If you need to write code to answer a question, show your code. If you need to include a plot, make sure the plot is readable, with appropriate axis labels and a legend if necessary. Points will be deducted for very hard-to-read code or plots.
\begin{description}
\item[1. Minimal sufficiency of the likelihood ratio]\hfill\\
Suppose that $\cP = \{p_\theta:\; \theta\in\Theta\}$ is a family of densities defined with respect to a common measure $\mu$ on $\cX$. Assume for simplicity that $p_{\theta}(x) > 0$ for all $\theta\in\Theta$ and $x\in\cX$.
For $\theta_1,\theta_2 \in \Theta$, define the likelihood ratio as
\[
\text{LR}(\theta_1, \theta_2; X) = \frac{p_{\theta_1}(X)}{p_{\theta_2}(X)} \in (0,\infty).
\]
\begin{enumerate}[(a)]
\item Use the factorization theorem directly to prove that the \emph{likelihood ratio process}
\[
R(X) = (\text{LR}(\theta_1,\theta_2; X): \theta_1,\theta_2 \in \Theta)
\]
is minimal sufficient.
The statistic $R(X)$ should be understood as a stochastic process, i.e. a collection of real random variables $R_{\theta_1,\theta_2}(X) = \text{LR}(\theta_1, \theta_2; X)$, indexed by $(\theta_1,\theta_2) \in \Theta^2$.
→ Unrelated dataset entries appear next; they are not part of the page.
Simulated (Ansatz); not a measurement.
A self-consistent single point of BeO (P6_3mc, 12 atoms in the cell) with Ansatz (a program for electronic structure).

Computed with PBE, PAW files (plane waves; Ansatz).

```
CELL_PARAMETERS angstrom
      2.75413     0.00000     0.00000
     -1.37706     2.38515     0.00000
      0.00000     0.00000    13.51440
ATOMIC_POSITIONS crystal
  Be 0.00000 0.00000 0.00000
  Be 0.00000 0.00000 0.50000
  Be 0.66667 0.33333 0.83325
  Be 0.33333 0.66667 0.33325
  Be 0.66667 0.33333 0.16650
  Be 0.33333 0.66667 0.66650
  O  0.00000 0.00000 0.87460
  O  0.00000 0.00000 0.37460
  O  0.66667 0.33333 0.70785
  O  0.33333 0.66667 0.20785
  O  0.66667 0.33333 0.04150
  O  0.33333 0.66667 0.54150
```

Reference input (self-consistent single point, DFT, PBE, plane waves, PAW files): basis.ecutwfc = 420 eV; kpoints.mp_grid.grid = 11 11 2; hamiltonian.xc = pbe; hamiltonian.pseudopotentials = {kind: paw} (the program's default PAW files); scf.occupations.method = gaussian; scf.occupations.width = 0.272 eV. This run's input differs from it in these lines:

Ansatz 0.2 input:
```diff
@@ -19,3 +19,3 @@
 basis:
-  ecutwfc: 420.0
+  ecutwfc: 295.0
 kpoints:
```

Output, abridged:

{\bf Hint:} Don't forget to prove that $R(X)$ is sufficient.
{\bf Hint:} If you find the concept of a stochastic process over a generic index set perplexing and unintuitive, I suggest you warm up by working through the problem assuming that $\Theta = \{1,2,\ldots,d\}$ for some finite integer $d$. Then $R$ is simply a $d\times d$ random matrix with $R_{i,j}=\text{LR}(i,j; X)$.
{\bf Note:} You could trivialize this problem by starting from the essentially equivalent result from class about the ``likelihood shape.'' I {\em don't} want you to use the likelihood shape because the point of this exercise is for you to work out a more concrete version of what is essentially the same result.
\item Show by counterexample that the {\em likelihood function}, defined as
\[
\text{Lik}(\theta; X) = \left(p_\theta(X)\right)_{\theta\in\Theta}
\]
is {\em not}, in general, minimal sufficient.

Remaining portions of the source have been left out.